[SOLVED] splitting an html element

Darghon · May 18, 2009

Hello all, I'm trying to split a html element into arguments

example:

into:

Array("tagName" : "img" , "src" : "Style/Imag...png", "height" : "75px", "alt" : "Civilian Img");

but I haven't got a clue how to do it.

any tips/tricks on how to pull this off?

Adam · May 18, 2009

I'd probably split the HTML by white space, then run a few regular expressions on each part to determine if it's the opening tag, an attribute, the end, etc. Probs need to watch out for things like "checked" - 1 word arguements. Best place to start is to work out what's distinct for each part, how you can recognize them. For example the start tag will have a '<' on the left, attributes will have the equals: 'something=something'.. etc. etc.

More information on regular expressions

Using regular expressions with JavaScript

Good luck!

Glad to help further if you run into troubles.

Ken2k7 · May 18, 2009

Well split by spaces isn't the best idea. Your alt case will be messed up.

I would just use Regex on the whole thing.

Adam · May 18, 2009

Ah yeah you're right! Wouldn't work if some of the HTML is a little messed up as well.

Yup, Regex all the way!

Darghon · May 18, 2009

well what I tried in the mean while was a loop that checks every character

so each time it passes a space, it dumps its buffer into an array, if it passes a quote, it ignores spaces till it finds another quote, and that all works incredibly well

but, the result of the entire thing is, elements are converted correctly and reassembled to Dom objects as they should, but I'd like to strip all the new lines and tabs from the tags, but doing something like =>if(tag.substr(i,1) == "\n" || tag.substr(i,1) == "\t" || tag.substr(i,1) == "")

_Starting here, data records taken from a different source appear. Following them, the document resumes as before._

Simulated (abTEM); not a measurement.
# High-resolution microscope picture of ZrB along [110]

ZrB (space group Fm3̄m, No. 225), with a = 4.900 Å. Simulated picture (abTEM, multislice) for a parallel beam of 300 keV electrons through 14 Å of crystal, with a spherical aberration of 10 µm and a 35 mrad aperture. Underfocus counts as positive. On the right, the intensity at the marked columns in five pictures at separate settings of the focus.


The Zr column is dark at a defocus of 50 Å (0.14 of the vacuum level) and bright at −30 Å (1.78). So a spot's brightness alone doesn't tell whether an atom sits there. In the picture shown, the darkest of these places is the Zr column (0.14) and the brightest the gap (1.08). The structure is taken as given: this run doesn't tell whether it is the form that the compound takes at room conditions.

but with no result, here is my splitTag function:

function splitTag(tag){
var list = new Array();
var buffer = "";
var ignoreSpace = false;
var ignoreNextChar = false;
var openedQuote = false;
for(var i = 0;i < tag.length;i++){
	if(tag.substr(i,1) == "\n" || tag.substr(i,1) == "\t" || tag.substr(i,1) == ""){
		//I do nothin'
	}
	else{
		if(!ignoreSpace && tag.substr(i,1) == " "){
			if(buffer.length > 0){
				list[list.length] = buffer;
				buffer = "";
			}
		}
		else{
			if(ignoreSpace && tag.substr(i,1) == " "){
				buffer += tag.substr(i,1);
			}
			else if(ignoreNextChar){
				buffer += tag.substr(i,1);
				ignoreNextChar = false;
			}
			else if(tag.substr(i,1) == "'" || tag.substr(i,1) == "\""){
				if(openedQuote == ""){
					openedQuote = tag.substr(i,1);
					ignoreSpace = true;
				}
				else{
					if(openedQuote == tag.substr(i,1)){
						openedQuote = "";
						ignoreSpace = false;
					}
					else{
						buffer += tag.substr(i,1);
					}
				}
			}
			else if(tag.substr(i,1) == "\\"){
				ignoreNextChar = true;
				buffer += tag.substr(i,1);
			}
			else{
				buffer += tag.substr(i,1);	
			}
		}
	}
}
if(buffer.length > 0){
	list[list.length] = buffer;
	buffer = "";
}
return list;
}

now how can I pull this last thing off,

because right now, if I put a newline in my source code, the resulting layout drops a line as well... and I don't want that

thx in advance

Ken2k7 · May 18, 2009

Wow, I won't even begin to parse all that.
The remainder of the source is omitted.